I put together a notebook to finetune the BERT, ALBERT, DistilBERT and RoBERTa transformer models from HuggingFace for text classification using fastai-v2.
FastHugsTokenizer: A tokenizer wrapper than can be used with fastai-v2’s tokenizer.
FastHugsModel: A model wrapper over the HF models, more or less the same to the wrapper’s from HF fastai-v1 articles mentioned below
Vocab: A function to extract the vocab depending on the pre-trained transformer (HF hasn’t standardised this processes ).
Padding: Padding settings for the padding token index and on whether the transformer prefers left or right padding
Vocab for Albert-base-v2 : .json for Albert-base-v2’s vocab, otherwise this has to be extracted from a SentencePiece model file, which isn’t fun
Model Splitters: Functions to split the classification head from the model backbone in line with fastai-v2’s new definition of Learner
This notebooks heavily borrows from this notebook , which in turn is based off of this tutorial and accompanying article. Huge thanks to Melissa Rajaram and Maximilien Roberti for these great resources, if you’re not familiar with the HuggingFace library please given them a read first as they are quite comprehensive.
Thanks for creating this notebook, I find it quite helpful!
Based on the course, with an AWD_LSTM model you can achieve around 94% accuracy (albeit with a bit more fine tuning) on the IMDB sentiment analysis task. Any idea why we only get 86% accuracy (in the fasthugs_demo.ipynb notebook)? I thought transformers were supposed to be state of the art so I’m a bit surprised.
Instead of using a Classifier model, I want to import a BERT LM to fastai2 , and do some text predicitons.
The tokenization works fine, and the following command also. BTW this is the only Learner that I succeeded to make it work.
learn = LMLearner(dls, fasthugs_model_lm, loss_func=CrossEntropyLossFlat(), splitter=splitter,cbs=cbs)
However , I get a weird error message in the loss, input/target sizes. I am still struggling with the code, but I will appreciate if somebody has already succeeded.

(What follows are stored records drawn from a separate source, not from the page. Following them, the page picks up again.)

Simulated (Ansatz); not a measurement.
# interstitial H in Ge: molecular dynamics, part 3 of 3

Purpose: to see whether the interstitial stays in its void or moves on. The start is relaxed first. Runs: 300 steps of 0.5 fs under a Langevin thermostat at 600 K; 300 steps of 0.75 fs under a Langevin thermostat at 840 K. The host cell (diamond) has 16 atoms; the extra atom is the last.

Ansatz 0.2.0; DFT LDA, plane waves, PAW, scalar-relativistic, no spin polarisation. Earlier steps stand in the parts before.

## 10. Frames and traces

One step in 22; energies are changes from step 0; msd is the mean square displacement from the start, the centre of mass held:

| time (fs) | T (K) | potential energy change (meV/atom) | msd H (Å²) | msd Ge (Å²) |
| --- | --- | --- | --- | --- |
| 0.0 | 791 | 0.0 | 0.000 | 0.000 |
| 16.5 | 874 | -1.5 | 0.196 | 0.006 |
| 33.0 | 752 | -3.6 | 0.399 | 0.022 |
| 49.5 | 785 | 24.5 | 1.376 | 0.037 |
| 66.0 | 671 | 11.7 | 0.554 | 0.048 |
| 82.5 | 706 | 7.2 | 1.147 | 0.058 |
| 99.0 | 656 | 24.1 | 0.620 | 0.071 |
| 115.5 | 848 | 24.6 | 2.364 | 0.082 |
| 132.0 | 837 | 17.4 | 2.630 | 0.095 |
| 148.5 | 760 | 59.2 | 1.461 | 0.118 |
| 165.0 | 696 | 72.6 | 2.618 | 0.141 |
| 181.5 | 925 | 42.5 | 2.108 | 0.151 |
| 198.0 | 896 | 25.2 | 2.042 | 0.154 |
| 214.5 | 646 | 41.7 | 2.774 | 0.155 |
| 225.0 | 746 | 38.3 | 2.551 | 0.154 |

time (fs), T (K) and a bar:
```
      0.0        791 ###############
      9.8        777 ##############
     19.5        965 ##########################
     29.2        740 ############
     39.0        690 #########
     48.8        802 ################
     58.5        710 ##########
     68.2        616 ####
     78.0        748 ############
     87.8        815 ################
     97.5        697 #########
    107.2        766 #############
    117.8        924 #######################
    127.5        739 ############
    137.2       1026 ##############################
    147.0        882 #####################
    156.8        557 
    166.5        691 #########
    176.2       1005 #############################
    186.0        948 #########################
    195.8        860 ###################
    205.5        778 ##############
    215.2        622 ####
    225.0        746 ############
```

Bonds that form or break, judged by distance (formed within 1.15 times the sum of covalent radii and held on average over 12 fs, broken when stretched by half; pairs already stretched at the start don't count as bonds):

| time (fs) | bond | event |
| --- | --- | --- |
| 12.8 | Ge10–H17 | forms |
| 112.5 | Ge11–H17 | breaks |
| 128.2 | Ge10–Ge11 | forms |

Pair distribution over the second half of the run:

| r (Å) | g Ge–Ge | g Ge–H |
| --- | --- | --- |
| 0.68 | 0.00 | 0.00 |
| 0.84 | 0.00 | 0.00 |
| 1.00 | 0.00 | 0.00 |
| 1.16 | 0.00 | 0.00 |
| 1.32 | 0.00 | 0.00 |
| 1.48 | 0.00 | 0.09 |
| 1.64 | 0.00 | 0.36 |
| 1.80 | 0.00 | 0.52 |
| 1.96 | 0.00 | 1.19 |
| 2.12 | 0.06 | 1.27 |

My goal is to use a trained roberta/huggingface language model for masked language prediction / next word prediction in a fastai environment.
I want to import a trained model in a large corpus, use as it is in fastai2, also as language mode. And make predictions using learn.predict.
In the last step,I would like to modify the model head to make classification of other task. Since I am learning fastai, I assume it would be easier to have all the customization done in fastai environment.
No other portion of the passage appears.